Get R-Squared after doing stepwise model selection in regression in R

linear modelmodel selectionrregression

I am using R commander to do stepwise model selection in a linear model. When I run stepwise model selection, it reduces some variables, and finally, a model with AIC is provided. However, it does not show the R-squared. I am wondering how I can determine the new value of R-squared? Moreover, is it possible to do stepwise model selection based on adjusted R-squared, not AIC nor BIC?

Best Answer

A number of summary statistics of a linear model are not stored in the returned object of class lm, but can be extracted from it with the summary() method:

> fit <- lm(waiting ~ eruptions, faithful)
> names(summary(fit))
 [1] "call"          "terms"         "residuals"     "coefficients" 
 [5] "aliased"       "sigma"         "df"            "r.squared"    
 [9] "adj.r.squared" "fstatistic"    "cov.unscaled"

Adjusted R squared is stored in adj.r.squared. Beware that adjusted R squared is still an in sample estimate, i.e., the data used for fitting the model are also used for evaluation and it is thus still prone to overfitting when used as a model selection cirterion. To compute the out-of-sample R squared, you can fit with glm instead of lm (family=gaussian is equivalent to lm, although the optimization algorithm is different) and use the function cv.glm() from the package boot.
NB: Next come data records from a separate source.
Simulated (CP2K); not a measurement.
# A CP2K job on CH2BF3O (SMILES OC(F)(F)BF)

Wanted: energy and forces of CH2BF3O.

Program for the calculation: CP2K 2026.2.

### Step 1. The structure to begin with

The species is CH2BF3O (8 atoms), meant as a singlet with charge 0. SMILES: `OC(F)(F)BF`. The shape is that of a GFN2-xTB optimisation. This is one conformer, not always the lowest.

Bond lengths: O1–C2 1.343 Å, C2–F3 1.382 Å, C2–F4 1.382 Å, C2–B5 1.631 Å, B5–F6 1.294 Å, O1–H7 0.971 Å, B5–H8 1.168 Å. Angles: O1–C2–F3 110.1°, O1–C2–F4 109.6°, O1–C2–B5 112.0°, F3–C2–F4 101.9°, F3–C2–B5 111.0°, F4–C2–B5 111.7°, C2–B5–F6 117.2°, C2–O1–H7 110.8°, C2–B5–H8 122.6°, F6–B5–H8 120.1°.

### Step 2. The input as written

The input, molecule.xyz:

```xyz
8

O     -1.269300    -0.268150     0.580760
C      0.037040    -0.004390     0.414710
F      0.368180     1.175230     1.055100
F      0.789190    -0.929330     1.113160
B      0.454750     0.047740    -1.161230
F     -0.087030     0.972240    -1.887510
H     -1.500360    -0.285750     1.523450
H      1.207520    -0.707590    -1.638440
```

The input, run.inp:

And now a comment for collecting downvotes ;-) There are problems with stepwise selection and it is possible to construct cases where it fails. On the other hand, it is much better than its reputation: an extended study by Hastie and Tibshirani found it to be comparable to an exhaustive full optimal search "throughout", which is quite amazing considering the strong advises against stepwise selection here on CV.

Hastie, Trevor, Robert Tibshirani, and Ryan J. Tibshirani. "Extended comparisons of best subset selection, forward stepwise selection, and the lasso." arXiv:1707.08692 (2017).